Markdown Lazy Links in Python

One of the things I am most excited about in Engineer 0.5.0 is the new support for Markdown Lazy Links. My implementation is actually a bit richer than Brett Terpstra’s original sample, though it’s not quite as elegant as the original either. In particular, Engineer’s implementation allows you to add lazy links to posts that already have numeric reference links. Also, you can optionally have Engineer transform the lazy links into numeric links during a build. This can come in handy if you anticipate doing a lot of reorganizing of the post content at some point, and want to make sure links don’t break.
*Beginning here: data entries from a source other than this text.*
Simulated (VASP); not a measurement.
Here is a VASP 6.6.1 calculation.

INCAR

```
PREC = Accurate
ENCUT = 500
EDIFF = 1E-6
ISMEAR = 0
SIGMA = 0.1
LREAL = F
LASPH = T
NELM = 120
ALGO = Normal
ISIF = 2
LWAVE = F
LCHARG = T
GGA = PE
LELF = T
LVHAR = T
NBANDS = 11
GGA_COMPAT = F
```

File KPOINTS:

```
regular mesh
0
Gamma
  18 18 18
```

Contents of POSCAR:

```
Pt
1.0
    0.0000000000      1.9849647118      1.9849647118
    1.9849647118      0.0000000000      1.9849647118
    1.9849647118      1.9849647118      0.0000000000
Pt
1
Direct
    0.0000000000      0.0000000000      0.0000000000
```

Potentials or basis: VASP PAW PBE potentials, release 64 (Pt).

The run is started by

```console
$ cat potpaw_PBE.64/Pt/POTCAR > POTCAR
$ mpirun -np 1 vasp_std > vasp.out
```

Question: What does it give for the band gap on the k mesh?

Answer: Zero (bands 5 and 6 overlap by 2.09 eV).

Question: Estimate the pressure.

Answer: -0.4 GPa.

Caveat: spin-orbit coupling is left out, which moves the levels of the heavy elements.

It took some time to unpack Brett’s elegant regular expression into the Python form, mostly because Ruby is very foreign to me, and its regex engine has some default behaviors that differ from Python’s. In particular, it took some time to figure out exactly what flags to pass in so that things behaved appropriately. I’m still not sure I got it completely right, though my unit tests seem to pass and I’ve been using the plugin for some time so I think it’s stable.

I chose to use the VERBOSE regular expression form so it’s clearer how the expression works. Hopefully that will save someone some time if they’re looking to port the thing to some other regular expression language. You can find the source in the GitHub repository, but I’m pasting the relevant class below as well. Note that this is an Engineer PostProcessor plugin, so some of the code is simply scaffolding for the plugin system. If you find a bug, please let me know, or even better, file an issue on GitHub.

class LazyMarkdownLinksPlugin(PostProcessor):
    # Inspired by Brett Terpstra:
    # http://brettterpstra.com/2013/10/19/lazy-markdown-reference-links/
    _link_regex = re.compile(r'''
        (           # Start group 1, which is the actual link text
            \[          # Match a literal [
            [^\]]+      # Match anything except a literal ] - this will be the link text itself
            \]          # Match a literal ]
            \s*         # Any whitespace (including newlines)
            \[          # Match the opening bracket of the lazy link marker
        )           # End group 1
        \*          # Literal * - this is the lazy link marker
        (           # Start group 2, which is everything after the lazy link marker
            \]          # Literal ]
            .*?^        # Non-greedy match of anything up to a new line
            \[          # Literal [
        )           # End Group 2
        \*\]:       # Match a literal *]: - the lazy link URL definition follows this
        ''', re.MULTILINE | re.DOTALL | re.UNICODE | re.VERBOSE)

    _counter_regex = re.compile(r'\[(\d+)\]:', re.UNICODE)
    _counter = 0

    @classmethod
    def _replace(cls, match):
        cls._counter += 1
        sub_str = '%s%s%s%s]:' % (match.group(1), cls._counter, match.group(2), cls._counter)
        return sub_str

    @staticmethod
    def get_max_link_number(post):
        all_values = set([int(i) for i in LazyMarkdownLinksPlugin._counter_regex.findall(post)])
        return max(all_values) if all_values else 0

    @classmethod
    def preprocess(cls, post, metadata):
        from engineer.conf import settings

        logger = cls.get_logger()
        content = post.content_preprocessed
        cls._counter = cls.get_max_link_number(content)

        # This while loop ensures we handle overlapping matches
        while cls._link_regex.search(content):
            content = cls._link_regex.sub(cls._replace, content)
        post.content_preprocessed = content
        if getattr(settings, 'LAZY_LINKS_PERSIST', False):
            if not post.set_finalized_content(content, cls):
                logger.warning("Failed to persist lazy links.")
return post, metadata